Big Data Storage: Retaining the Nutritional Value of Your Data
Data is like a multicourse meal: it has shape and flavor, but you often don’t consume it all at once! In the Enterprise Data Platform, data relevant to various business cases flows through the different layers of processing and preparation on the platform while having flavors (like aggregations) added to it. Not unlike the great meal you are preparing (where you prep and cook, then serve your meal, and finally store the leftovers), there are three stages (or “shapes”) to data – raw data, in-process data, and processed (or summarized) data.
With multiple options available to store these “shapes”, choosing the “best” data storage solution can often be challenging for enterprise analytical applications. Usually, an enterprise has a large number of such applications (several hundred is typical) built to serve specific needs. The storage option has to match usage scenarios, query patterns, and analytical needs of these apps. In addition, a number of business trends, as well as security and compliance needs, are fueling the growing hunger for optimal storage. From a storage systems standpoint, the overriding concern should be the “response time” experienced by a user of the Enterprise Analytics System as a whole or for individual app experiences, with cost and security as additional considerations.
In prior articles, we covered the readiness of the Enterprise Data Platform for digital transformation, data ingestion, and the data processing options and capabilities. This article, co-authored with Mataprasad Agrawal, covers the Data Storage layer (highlighted in red in the diagram below). It addresses the question of how to spec a storage system given the application requirements.
The key drivers for choosing an appropriate storage system in a digitally driven enterprise are:
- Data growth and disruptive storage upgrades.
- Optimal utilization of storage resources to meet required performance SLAs.
- Capex and opex required for storage.
- Operations continuity and data protection requirements.
As the demand and complexity of enterprise data apps grow, the need to retain it longer (possibly indefinitely) and access it quickly presents challenges in not only storing it but also managing, archiving, and securing it over its lifecycle with minimal overhead. (Think about all those containers of leftovers in your freezer.)
In some industries (such as Media & Entertainment, Oil & Gas, and Life Sciences), data applications may need to store/transfer hundreds of thousands of files, each hundreds of gigabytes in size. There are two primary challenges with that:
- The bandwidth required to transfer the large volume files, i.e., being able to support a large number of files without slowing down individual accesses as the file count increases.
- Scalability and data protection.
In a traditional scenario, storage starts with adding one clustered SAN-attached storage or scale-out Networked Attached Storage (NAS) array, followed by another (and another, and another…). But as data increases in size and accessibility requirements grow, enterprises are challenged with the cost and management problems of such huge data volumes.

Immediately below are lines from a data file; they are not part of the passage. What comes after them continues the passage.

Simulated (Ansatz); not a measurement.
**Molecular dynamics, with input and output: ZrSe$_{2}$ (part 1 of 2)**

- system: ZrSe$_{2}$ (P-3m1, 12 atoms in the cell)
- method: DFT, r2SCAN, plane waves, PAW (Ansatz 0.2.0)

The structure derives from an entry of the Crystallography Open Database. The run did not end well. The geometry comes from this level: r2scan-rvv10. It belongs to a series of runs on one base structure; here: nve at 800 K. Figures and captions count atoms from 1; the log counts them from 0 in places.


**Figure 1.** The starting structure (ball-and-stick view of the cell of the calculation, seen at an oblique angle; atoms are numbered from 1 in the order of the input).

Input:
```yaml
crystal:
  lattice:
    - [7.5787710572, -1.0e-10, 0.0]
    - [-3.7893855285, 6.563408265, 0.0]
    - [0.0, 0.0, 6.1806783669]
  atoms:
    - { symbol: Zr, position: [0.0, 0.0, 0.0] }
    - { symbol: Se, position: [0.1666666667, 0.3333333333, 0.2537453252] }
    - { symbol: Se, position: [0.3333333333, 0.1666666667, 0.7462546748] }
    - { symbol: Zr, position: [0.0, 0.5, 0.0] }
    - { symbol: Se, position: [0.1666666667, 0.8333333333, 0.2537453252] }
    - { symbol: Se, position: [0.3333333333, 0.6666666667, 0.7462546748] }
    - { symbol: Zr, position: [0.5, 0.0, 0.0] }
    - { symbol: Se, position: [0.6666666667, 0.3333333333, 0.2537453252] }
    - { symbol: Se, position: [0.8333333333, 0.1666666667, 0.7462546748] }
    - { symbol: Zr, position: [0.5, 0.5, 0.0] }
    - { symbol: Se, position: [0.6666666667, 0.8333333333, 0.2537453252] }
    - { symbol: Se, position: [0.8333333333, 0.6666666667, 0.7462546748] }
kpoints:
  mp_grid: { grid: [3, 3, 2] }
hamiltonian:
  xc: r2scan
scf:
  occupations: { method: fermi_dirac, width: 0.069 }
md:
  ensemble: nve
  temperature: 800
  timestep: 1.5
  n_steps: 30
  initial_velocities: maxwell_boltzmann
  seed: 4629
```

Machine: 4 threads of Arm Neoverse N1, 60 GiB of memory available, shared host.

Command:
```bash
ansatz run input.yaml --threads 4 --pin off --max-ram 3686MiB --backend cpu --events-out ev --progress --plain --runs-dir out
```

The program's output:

While it is certainly difficult to recommend a perfect storage system, architecting a successful one should not be a challenge, if we understand the desired attributes of this system. Here are a few such attributes.
- Scalability: No degradation in performance irrespective of data volume, i.e., throughput and latency must be scalable.
- High availability: Widely distributed, across data centers and/or geographies.
- Inherent support for analytical apps: Without need to redesign storage.
- Ease of integration: With enterprise ecosystem of public, private, or virtual private cloud, with enough protection.
- Elasticity: Flexibility to add or remove capacity based on need.
- Durability and affordability: In terms of recurring management and storage cost.
- Self-management: The built-in ability to handle failures, e.g., if a disk or server fails, it is not repaired immediately but the operation is redirected to available resources.
With the dramatic changes in both enterprise data requirements and storage technologies, as outlined above, customers need the ability to leverage the latest big data technology for storage. The following table summarizes the options.
|Desired Storage Characteristics||Storage Options||Data Shape||Technology*|
|Scalability, Elasticity, Self-healing||HDFS, NoSQL Stores||Raw, In-process||HDFS-ready storage solutions likeEMC’s Isilon scale-out NAS platform,Cleversafe, NetApp’s Open Solution for Hadoop with DAS, Hitachi Data Systems (HDS), Lustre support from Intel, GPFS from IBM, open source solutions including Ceph and Cassandra|
|Data replication, flexible data structure, rapid ingestion, quick response, high frequency||NoSQL StoresGraph, Key-value, document-oriented||Raw, Processed||Over 100 well-known NoSQL systems including Cassandra, MongoDB,CouchDB, Redis, Riak, Membase, Neo4j, and HBase|
|Very fast response times||In-memory stores||Processed||Couchbase, MemSQL, Aerospike, Redis, SAP HANA, IBM Blu for DB2, VoltDB,Oracle TimesTen, and Gemfire|
|Structured storage, medium to low capacity (to a few TB)||RDBMS / MPP Systems||Raw, In-process, Processed||MySQL Cluster, MS SQL Server 2014, Oracle, Teradata, IBM Netezza, etc.|
*Each category has many technologies. Only a few a listed.
As petabyte-scale data stores increasingly become key to business advantage, and as data growth continues to outpace traditional approaches, there is a corresponding desire to keep this data forever while ensuring that it is highly available, all at affordable cost. Enterprise data analytical apps are completely reliant on data storage to ensure optimal throughput and latency. Enterprises need to accomplish this objective without growing administrative or data storage staff at the same rate as data grows. Well-designed storage systems leverage their abilities like self-healing and elasticity to handle the workload extended by modern analytical apps.